This Ph.D. thesis (367k compressed postscricpt) is concerned with pruning in relational learning, a subarea of the rapidly growing field of Inductive Logic Programming. In many real-world problems not only the values of the attributes, but also relations between them may be relevant for the definition of the target concept. Relational learning algorithms extend classical propositional learning systems like CN2 and ID3 with the ability to include this kind of knowledge. From a set of positive and negative examples and background knowledge in the form of PROLOG relations, relational learners will try to find a PROLOG program that can derive the positive, but not the negative examples. As real-world problems very often contain erroneous values and incomplete or misclassified examples, noise handling is an important problem that has to be faced. Pruning is the common framework for avoiding this problem of overfitting the noise in the data. The basic idea is to incorporate a bias towards more general and simpler theories in order to avoid fitting overly specific theories that try to find explanations for noisy examples.
Pre-pruning methods deal with noise during learning. Instead of trying to find a theory that is complete and consistent with the given training data, heuristics - so-called stopping criteria - are used to relax this constraint by stopping the learning process although some positive examples might not yet be explained and some of the negative examples may still be covered by the current theory. We review some of the basic algorithms that use this approach, most importantly FOIL which is the ancestor of most relational learning algorithms. Thereafter we introduce a new system, FOSSIL. While it uses the same basic separate-and-conquer learning strategy as FOIL, FOSSIL employs a new search heuristic based on statistical correlation which has several interesting properties that distinguish it from other approaches. Most importantly, we show how the correlation heuristic can effectively deal with noise when used with the simple cutoff stopping criterion. This new simple and efficient criterion does not depend on the number of training examples or on the amount of noise in the data and thus seems to be more robust than alternative approaches.
Another family of algorithms deals with noise after learning. These post-pruning algorithms typically first induce a theory that is complete and consistent with the training data. Then this theory is examined and clauses and literals that only explain characteristics of the particular training set used and thus do not reflect true regularities of the domain are discarded. The quality of the found clauses and literals is commonly evaluated on a separate set of training examples that have not been seen during learning. We review two common post-pruning methods, Reduced Error Pruning (REP) and GROW, a variant that uses a top-down search. While both methods prove to be very effective in noise-handling, they are also very inefficient.

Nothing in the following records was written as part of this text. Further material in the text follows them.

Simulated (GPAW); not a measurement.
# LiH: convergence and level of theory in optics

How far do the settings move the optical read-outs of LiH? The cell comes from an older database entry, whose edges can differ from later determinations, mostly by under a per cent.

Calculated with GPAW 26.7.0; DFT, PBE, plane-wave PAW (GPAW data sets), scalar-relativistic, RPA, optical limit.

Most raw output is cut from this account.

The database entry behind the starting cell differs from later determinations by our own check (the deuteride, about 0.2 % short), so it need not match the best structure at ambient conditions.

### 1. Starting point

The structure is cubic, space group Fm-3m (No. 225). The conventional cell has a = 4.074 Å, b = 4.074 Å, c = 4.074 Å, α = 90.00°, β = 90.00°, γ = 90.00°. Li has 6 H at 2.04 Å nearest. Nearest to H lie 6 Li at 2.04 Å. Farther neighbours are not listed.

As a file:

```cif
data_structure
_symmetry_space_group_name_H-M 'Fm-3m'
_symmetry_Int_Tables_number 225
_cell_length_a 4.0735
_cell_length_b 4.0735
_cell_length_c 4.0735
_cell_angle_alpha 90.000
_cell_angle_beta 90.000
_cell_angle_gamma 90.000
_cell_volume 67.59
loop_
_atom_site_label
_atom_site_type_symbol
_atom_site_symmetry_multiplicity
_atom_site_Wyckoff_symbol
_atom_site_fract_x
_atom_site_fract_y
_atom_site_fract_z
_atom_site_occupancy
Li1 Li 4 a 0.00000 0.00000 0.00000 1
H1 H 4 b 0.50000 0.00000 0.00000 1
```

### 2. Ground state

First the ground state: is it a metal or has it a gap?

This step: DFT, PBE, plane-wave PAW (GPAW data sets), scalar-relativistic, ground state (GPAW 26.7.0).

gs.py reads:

One of the reasons for the inefficiency of post-pruning methods is that the intermediate theory resulting from the initial overfitting phase can be much more complex than the final theory. Thus a lot of effort has to be wasted in generating and subsequently simplifying this intermediate theory. One way for reducing this problem is to combine pre- and post-pruning. For this purpose pre-pruning heuristics are used to reduce (not entirely prevent) the amount of overfitting, so that learning and pruning will be more efficient. Our method, Top-Down Pruning (TDP), uses FOSSIL's simple cutoff stopping criterion to systematically vary the overfitting avoidance bias. Theories pruned to different degrees are generated in a top-down, general-to-specific order. The accuracies of the theories are evaluated on a separate set of data and the most specific theory with an accuracy comparable to the accuracy of the best theory so far will be submitted to a subsequent post-pruning phase. Experiments show that this initial top-down search for a better starting theory can be more efficient than the overfitting phase of classical post-pruning algorithms. As this search will typically return a theory that is closer to the final theory, we can also achieve a significant speed-up in the post-pruning phase along with a slight gain in accuracy.
Motivated by the success of this method, we have developed a more rigorous approach that tightly integrates pre- and post-pruning. Instead of learning an entire theory and pruning it thereafter, Incremental Reduced Error Pruning (I-REP) prunes single clauses right after they have been learned. This new algorithm entirely avoids the learning of an overfitting theory by using post-pruning methods as a pre-pruning stopping criterion and thus significant speedups can be achieved in noisy domains. As it avoids some problems with other approaches that incorporate post-pruning, I-REP also learns more accurate theories.
In a series of experiments in propositional and relational domains we have tried to confirm the quality of our algorithms, and found that in noisy domains, I-REP is superior in terms of both, accuracy and efficiency. However, this advantage was not as clear in propositional domains as it was in domains that require relations. Pre-pruning as used in FOSSIL appears to be the most stable method and should be used when nothing is known about the domain. A setting of 0.3 for its cutoff parameter has yielded good results in almost all tested domains, which illustrates the robustness of this algorithm against varying noise levels and varying training set sizes.
The research has been conducted at the Austrian Research Institute for Artificial Intelligence with support from the Austrian Fonds zur Förderung der wissenschaftlichen Forschung.